Buying Property in Greece as a Foreigner: The Complete 2026 Guide
Buying Property in Greece as a Foreigner: The Complete 2026 Guide
You've spent two weeks on an island, watched the light move across white walls at 6pm, and started doing mental arithmetic on property listings. It feels attainable — prices that would buy you a broom closet in London or Los Angeles stretch to a proper sea-view apartment in Crete or the Peloponnese. And largely, foreigners can and do buy property in Greece every year without drama.
But the process is not casual. Greece operates on a civil law system with mandatory notarial deeds, a transitioning land registry, a required tax number, and — for non-EU buyers in certain island locations — a military clearance requirement that most people discover far too late. This guide walks you through every stage, so you arrive prepared rather than surprised.

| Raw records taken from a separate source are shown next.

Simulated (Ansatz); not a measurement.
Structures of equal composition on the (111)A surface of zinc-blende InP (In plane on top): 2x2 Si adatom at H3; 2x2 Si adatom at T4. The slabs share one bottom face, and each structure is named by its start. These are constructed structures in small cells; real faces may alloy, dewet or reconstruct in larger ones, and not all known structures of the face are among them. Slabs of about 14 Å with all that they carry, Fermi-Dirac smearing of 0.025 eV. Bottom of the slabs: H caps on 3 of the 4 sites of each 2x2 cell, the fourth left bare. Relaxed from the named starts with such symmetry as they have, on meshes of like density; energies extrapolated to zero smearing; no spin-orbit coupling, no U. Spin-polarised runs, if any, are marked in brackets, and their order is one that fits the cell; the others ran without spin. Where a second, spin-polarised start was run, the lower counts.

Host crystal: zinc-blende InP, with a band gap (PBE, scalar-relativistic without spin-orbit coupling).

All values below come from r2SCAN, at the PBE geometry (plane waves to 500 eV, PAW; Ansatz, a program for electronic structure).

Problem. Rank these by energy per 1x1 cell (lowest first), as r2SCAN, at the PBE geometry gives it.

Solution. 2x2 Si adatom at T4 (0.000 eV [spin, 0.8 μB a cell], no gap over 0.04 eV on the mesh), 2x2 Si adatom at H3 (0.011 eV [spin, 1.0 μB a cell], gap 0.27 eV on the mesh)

Can Foreigners Buy Property in Greece?
Yes, with one important caveat. EU and EEA citizens buy property in Greece under exactly the same terms as Greek nationals — no restrictions, no special permits, no additional approvals.
Non-EU citizens (Americans, Canadians, Australians, British nationals post-Brexit, and others) can also buy freely across most of Greece. The exception is a category of designated "border regions" — primarily the East Aegean islands (Chios, Lesvos, Samos, Limnos, Rhodes, Kos, and others in the Dodecanese) plus certain northern mainland prefectures (Evros, Kastoria, Kilkis, Florina, and others). In these zones, non-EU buyers must obtain a permit from the Ministry of National Defence before completing any purchase. The permit is routinely granted to legitimate buyers, but the application process takes two to six months and must be started well before you expect to sign. Jumping into a pre-contract before the permit arrives is a serious mistake — any notarial deed executed without the clearance is legally void from inception.
For the majority of popular buying destinations — Athens, Thessaloniki, Crete, Corfu, the Cyclades — there are no additional hoops beyond the standard process described below.
Step 1: Get Your AFM (Greek Tax Number)
Before you can sign anything, pay any tax, or open a Greek bank account, you need an AFM (Arithmos Forologikou Mitroou) — a nine-digit tax identification number issued by Greece's Independent Authority for Public Revenue (AADE).
If you're buying remotely, the most efficient path is to grant a Power of Attorney (PoA) to your Greek property lawyer, who can apply on your behalf through the AADE digital system. Since December 2025, AADE requires an apostilled birth certificate (stating both parents' full names) plus a certified copy of your passport, your PoA, and a declaration of your non-resident address. Your lawyer can handle the full application without you ever stepping foot in a Greek tax office.
If you're physically in Greece, you can apply in person at the local tax office (DOY) for the area where the property is located. The process typically takes a few days.
The AFM is your key to everything that follows — without it, no notary will proceed to closing.
Step 2: Appoint Your Independent Lawyer
Greek law no longer technically requires a buyer to have legal representation at the notarial deed signing, but skipping it is genuinely risky. Your lawyer's job is not ceremonial. They will:
- Conduct a 20-year chain-of-title search at the relevant registry to rule out hidden liens, unregistered inheritances, and historic mortgage claims
- Verify that the property is correctly registered in the Ktimatologio (the national digital cadastre) and holds an active 12-digit cadastral code (KAEK)
- Check planning compliance to confirm all structures have valid building permits
- Identify any "arbitrary constructions" — unpermitted extensions or modifications — that the seller must regularize before closing
- Ensure the seller holds a valid five-year ENFIA (annual property tax) clearance certificate
- Coordinate with the notary, the civil engineer, and AADE at every stage
Lawyer fees typically run 1–1.5% of the purchase price plus VAT. Use someone independent — not the agent's in-house counsel, and not the seller's lawyer.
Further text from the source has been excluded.